Backing workers in discrimination suits. Signing off on a $1 billion class action judgment. Spurning attacks on federal regulations.
President Barack Obama's appointees to the federal appeals courts have started to leave their mark on the business world, to the chagrin of corporate executives. Appellate lawyers say it's too early to see major swings in the law, but individual rulings on labor, class actions and administrative law show signs of a shift to the left.
"Over the last eight years the courts of appeals have become decidedly less friendly to business overall, though the Supreme Court has served as something as a check on those courts," said Kannon Shanmugam, who leads the appellate practice at Williams & Connolly.
Fifty-five judges have been confirmed to the federal appeals courts since 2009, with 31 of those judges replacing Republican appointees. Obama's appointees make up just under a third of all active judges on the circuit courts, although their influence is less pronounced when senior judges are included in the tally.
Newer judges' influence on their respective courts varies. There's been a noticeable ideological flip on the Fourth Circuit, covering Virginia, Maryland, West Virginia, North Carolina and South Carolina, which has six Obama appointees out of 15 active judges. The majority of judges on that court, which was among the most conservative in the nation when Obama took office, are now Democratic appointees. On the Seventh Circuit, on the other hand, Obama has seated just one judge.
Rex Heinke, co-leader of the appellate practice at Akin Gump Strauss Hauer & Feld, said he hasn't observed an overhaul in areas of law affecting business over the past eight years, although the president's nominees to the bench "are certainly more liberal than the judiciary when he came into office."
"There would be a dramatic shift if there were liberal justices added to the Supreme Court," Heinke said. "For example, there have been all sorts of decisions on the Supreme Court in recent years about the use of arbitration to settle disputes, and the court has been very sympathetic to claims that agreements to arbitration be upheld. I suspect a more liberal justice on the Supreme Court might well have a different view."
Lawyers say the change they see in the appeals courts—the last litigation stop for the majority of cases—has been incremental. Mary Helen Wimberly, an appellate litigator at Hogan Lovells, noted a few key rulings by Obama appointees siding with class action plaintiffs. She pointed to a Sixth Circuit decision in 2015 by Judge Jane Stranch that reversed the dismissal of a gender discrimination class action against Walmart Stores Inc.
Stranch, who was confirmed in 2010, ruled that female Walmart employees weren't prohibited by time restrictions from pursuing a regionally-focused lawsuit against the mega-retailer after the U.S. Supreme Court in 2011 rejected certification of a nationwide class of plaintiffs in Wal-Mart Stores v. Dukes.

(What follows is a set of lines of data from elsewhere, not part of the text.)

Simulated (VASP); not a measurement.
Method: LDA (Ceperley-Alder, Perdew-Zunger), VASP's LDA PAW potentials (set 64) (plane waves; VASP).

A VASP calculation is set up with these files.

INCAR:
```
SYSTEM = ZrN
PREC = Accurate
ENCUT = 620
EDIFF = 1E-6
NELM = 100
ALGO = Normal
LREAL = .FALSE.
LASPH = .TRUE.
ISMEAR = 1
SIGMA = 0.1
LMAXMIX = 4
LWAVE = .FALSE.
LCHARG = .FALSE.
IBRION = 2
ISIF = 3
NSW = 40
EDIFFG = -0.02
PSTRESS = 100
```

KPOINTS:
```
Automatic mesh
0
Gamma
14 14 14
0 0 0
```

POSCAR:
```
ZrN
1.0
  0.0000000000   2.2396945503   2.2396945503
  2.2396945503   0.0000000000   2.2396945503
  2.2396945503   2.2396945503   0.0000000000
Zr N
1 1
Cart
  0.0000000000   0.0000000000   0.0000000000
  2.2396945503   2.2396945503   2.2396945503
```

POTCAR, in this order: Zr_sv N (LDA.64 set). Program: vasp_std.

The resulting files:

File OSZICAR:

"Courts may be required to decide whether a follow-on class action or particular issues raised within it are precluded by earlier litigation, but we would eviscerate Rule 23 if we were to approve the blanket rule advocated by Wal-Mart," Stranch wrote.
Tenth Circuit Judge Robert Bacharach, who was confirmed in 2013, wrote a decision in 2014 that upheld a $1 billion judgment against the Dow Chemical Co. in favor of purchasers of polyurethane products alleging a price-fixing conspiracy. The court rejected Dow Chemical's challenge to the certification of a class under the tougher standard set out in Dukes.
Judges confirmed since 2009 have written decisions in employment cases hailed by the plaintiffs bar. Eleventh Circuit Judge Beverly Martin, confirmed in 2010, wrote a 2015 opinion that held that job applicants, not just current employees, could bring claims against an employer alleging that a company policy discriminated against older individuals. She was reversed by a full sitting of the court in October; Martin wrote a strong dissent.
"The Equal Employment Opportunity Commission (EEOC), the agency charged with enforcing the [Age Discrimination in Employment Act], has reasonably and consistently interpreted the statute to cover claims like Mr. Villarreal's," Martin wrote in the 2015 decision, referring to the plaintiff. "We must defer to that reading rather than venture our own guess about what the statute means."
In the Fifth Circuit, Judge Gregg Costa, confirmed in 2014, wrote a decision in 2015 holding that a jury could decide if a company should have to pay employees for their lunch break if the employer imposed travel obligations during that period of time.